A.9 Answers to Tutorial 9 tutorial

A.9.1 Answers for Sect. 9.6

The difference in odds is statistically significant, so either 2. or 4. is consistent with this conclusion… and we cannot tell which. The size of the OR is not the issue here: if the sample OR is statistically different from 1, it does not tell us much about the population OR except that it is (most likely) not one.

2. The odds are quite different, but not statistically significant, so chance cannot be ruled out as the reason why the OR is different from one. (This likely has a smaller sample size.) 3. The odds are a little different, but not statistically significant, so chance cannot be ruled out as the reason why the OR is different from one.

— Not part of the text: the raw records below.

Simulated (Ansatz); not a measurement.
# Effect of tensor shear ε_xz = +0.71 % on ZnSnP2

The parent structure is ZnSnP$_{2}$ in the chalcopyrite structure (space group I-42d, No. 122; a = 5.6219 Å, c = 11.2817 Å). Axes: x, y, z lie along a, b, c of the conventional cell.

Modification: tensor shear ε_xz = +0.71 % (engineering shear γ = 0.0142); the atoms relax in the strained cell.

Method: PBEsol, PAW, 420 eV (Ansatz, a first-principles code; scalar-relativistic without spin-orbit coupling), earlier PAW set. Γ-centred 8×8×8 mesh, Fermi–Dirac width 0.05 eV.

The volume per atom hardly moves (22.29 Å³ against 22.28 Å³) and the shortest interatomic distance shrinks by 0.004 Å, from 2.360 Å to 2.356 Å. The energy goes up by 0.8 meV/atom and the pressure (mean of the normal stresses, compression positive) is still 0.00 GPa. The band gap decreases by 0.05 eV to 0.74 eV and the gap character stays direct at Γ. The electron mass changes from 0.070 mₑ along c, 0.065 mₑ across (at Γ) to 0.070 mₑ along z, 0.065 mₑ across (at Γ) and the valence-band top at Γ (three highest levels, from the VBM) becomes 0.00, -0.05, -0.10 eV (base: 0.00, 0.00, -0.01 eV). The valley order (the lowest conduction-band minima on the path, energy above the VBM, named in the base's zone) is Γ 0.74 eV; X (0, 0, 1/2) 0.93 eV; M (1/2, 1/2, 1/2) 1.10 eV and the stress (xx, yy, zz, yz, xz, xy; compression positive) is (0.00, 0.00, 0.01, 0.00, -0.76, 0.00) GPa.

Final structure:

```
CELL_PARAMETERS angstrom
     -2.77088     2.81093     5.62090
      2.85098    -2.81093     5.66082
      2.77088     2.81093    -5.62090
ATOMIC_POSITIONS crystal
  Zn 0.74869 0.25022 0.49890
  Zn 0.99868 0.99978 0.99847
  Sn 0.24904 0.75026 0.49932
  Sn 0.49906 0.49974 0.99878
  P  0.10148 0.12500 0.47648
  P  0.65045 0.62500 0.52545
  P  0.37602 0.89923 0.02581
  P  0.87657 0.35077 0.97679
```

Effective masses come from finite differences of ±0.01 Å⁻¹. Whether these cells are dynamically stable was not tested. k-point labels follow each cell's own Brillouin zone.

A.9.2 Answers for Sect. 9.7

1. Incorrect is the one about means. 2. \(113/626 = 18.05\%\). 4. 18.05% of 47 is 8.48. See Table A.2. 5. \(25\div 88 = 0.284\). 6. \(22\div 491 = 0.0448\). 7. The OR is \(0.284\div 0.0448 = 6.3\). This OR means that the odds of having Hep. C is 6.3 times greater for students who have a tattoo, compared to those who do not have a tattoo.
TABLE A.2: Five-year mortality for artifical limb users
Had Hep. C Did not have Hep. C Total
Had tattoo 25 88 113
Did not have tattoo 22 491 513
Total 47 579 626

A.9.3 Answers to Sect. 9.8

Answers implied by H5P.

A.9.4 Answer for Sect. 9.9

No evidence of a difference in the mean number fatalities between female- and male-named hurricanes.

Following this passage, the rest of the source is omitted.